Provision for Income Taxes

The Company’s effective tax rate is below the 35.0% U.S. statutory rate due to tax benefits associated with being a REIT. The Company’s annualized effective tax rate (“AETR”) for the three months ended March 31, 2017 and March 31, 2016 was 15.6% and (5.5)%, respectively. The increase in income tax expense, and the corresponding AETR for the three months ended March 31, 2017, is principally related to the New Zealand JV.
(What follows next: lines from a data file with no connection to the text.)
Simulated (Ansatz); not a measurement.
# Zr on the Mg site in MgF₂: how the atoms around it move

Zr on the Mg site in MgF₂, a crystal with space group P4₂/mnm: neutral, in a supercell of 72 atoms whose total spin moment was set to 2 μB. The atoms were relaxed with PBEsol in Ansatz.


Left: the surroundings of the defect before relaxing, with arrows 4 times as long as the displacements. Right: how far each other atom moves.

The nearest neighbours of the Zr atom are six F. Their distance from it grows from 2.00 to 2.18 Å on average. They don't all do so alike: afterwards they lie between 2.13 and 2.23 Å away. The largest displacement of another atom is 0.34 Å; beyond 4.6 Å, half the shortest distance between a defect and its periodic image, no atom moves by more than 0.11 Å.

In accordance with GAAP, the Company recognizes the impact of a tax position if a position is “more-likely-than-not” to prevail. For the three months ended March 31, 2017, there were no material changes in uncertain tax positions.
Prepaid Taxes
In the first quarter 2017, the Company early adopted ASU No. 2016-16, Intra-Entity Transfers of Assets Other Than Inventory. ASU No. 2016-16 requires income tax consequences of intra-entity transfers of assets other than inventory be recognized in the period in which they occur. See Note 1Basis of Presentation. As a result, a cumulative-effect adjustment to retained earnings was recorded for the long-term prepaid federal income tax of $14.4 million related to recognized built-in gains on 2006, 2008 and 2010 intercompany sales of timberlands between the REIT and the TRS. Taxes for the transactions were paid at the time of sale, but the gain and income tax expense were deferred. See the Consolidated Statement of Shareholders’ Equity for the cumulative-effect adjustment to retained earnings due to the adoption of this standard.